Spoilt for choice
As a child my family's menu consisted of two choices: take it or leave it. Buddy Hackett
Choice is a luxury - well I am talking about practical choices, not philosophical ones. The overwhelming majority of people in the world today have no choice. They cannot choose what they eat, where they live, what they wear. But almost everyone in the developed world - even those at the bottom of society do have at least some choice, although, of course, the lower down the social strata you are, the more limited your choices are.
I think this post began as yet again I was trying to decide what to cook for dinner, when it occurred to me that this was a very middle-class and indulgent thing to do. There are so many people who cannot choose what they eat - they eat rice every day, or yams, or whatever it is that is basic and marginally nourishing and grown by their family. We watched Interstellar again the other day and there was a scene in that in which the family was eating corn - because that was all that was left to grow on earth. Whether this is at all plausible is beside the point - the Irish potato famine after all was a direct result of a single agricultural product. As I have now said at least twice, much of the world's population does not have that choice. So agonising over what to eat for dinner is basically decadent.
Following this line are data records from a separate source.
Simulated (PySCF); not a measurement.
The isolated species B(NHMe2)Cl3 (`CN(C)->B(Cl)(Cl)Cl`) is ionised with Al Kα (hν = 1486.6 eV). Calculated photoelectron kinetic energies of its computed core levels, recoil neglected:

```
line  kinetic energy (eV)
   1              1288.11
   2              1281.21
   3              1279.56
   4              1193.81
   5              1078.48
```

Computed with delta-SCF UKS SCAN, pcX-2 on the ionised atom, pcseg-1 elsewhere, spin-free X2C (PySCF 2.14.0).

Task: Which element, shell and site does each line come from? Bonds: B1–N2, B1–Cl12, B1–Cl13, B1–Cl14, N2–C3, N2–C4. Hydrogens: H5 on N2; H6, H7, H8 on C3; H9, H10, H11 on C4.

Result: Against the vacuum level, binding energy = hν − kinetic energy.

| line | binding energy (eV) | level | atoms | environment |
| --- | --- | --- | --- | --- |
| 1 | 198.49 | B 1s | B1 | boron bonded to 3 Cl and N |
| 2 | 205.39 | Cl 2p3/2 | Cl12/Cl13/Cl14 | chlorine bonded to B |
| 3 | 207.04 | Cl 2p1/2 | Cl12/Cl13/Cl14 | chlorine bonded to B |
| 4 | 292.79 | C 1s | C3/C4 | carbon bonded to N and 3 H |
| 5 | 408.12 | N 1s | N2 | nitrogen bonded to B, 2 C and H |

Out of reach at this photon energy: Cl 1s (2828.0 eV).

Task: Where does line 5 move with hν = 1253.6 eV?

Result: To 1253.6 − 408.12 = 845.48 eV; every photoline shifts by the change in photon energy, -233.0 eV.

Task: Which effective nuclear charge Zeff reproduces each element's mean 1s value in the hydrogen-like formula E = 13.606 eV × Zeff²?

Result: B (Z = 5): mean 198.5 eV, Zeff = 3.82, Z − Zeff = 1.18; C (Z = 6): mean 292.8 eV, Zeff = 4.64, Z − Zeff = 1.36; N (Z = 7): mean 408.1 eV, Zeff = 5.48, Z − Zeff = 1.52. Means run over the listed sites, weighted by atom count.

We also watched a new German series on SBS set in the 80s - Deutschland 83, in which a young East German soldier, recruited under pressure to spy for his masters, is sent to Bonn, where we see him in a supermarket facing a wall of fruit from which to choose. And this is what we privileged people have all the time - just look at the picture above - a bit extreme I will admit, but only a little. We can not only choose between different varieties of the basics of life but also between a range of luxuries and downright unnecessary things. Remember that lovely ad in which the lady in the milk bar recites a list of at least a dozen different types of milk? It sums it all up really as she gets to the truly 'out there' kinds of milk. Like all those things in the Aldi health food catalogue. And the young East German was seen in a later scene tackling a bar of Toblerone with a look of wonder on his face.
So stop complaining about whether the supermarkets are restricting your choices and just appreciate how much we have, and how much we do not need.
I think I have more to say on this subject and will come back to it tomorrow. Today I am feeling tired and have lost the thread of what it was I wanted to truly say.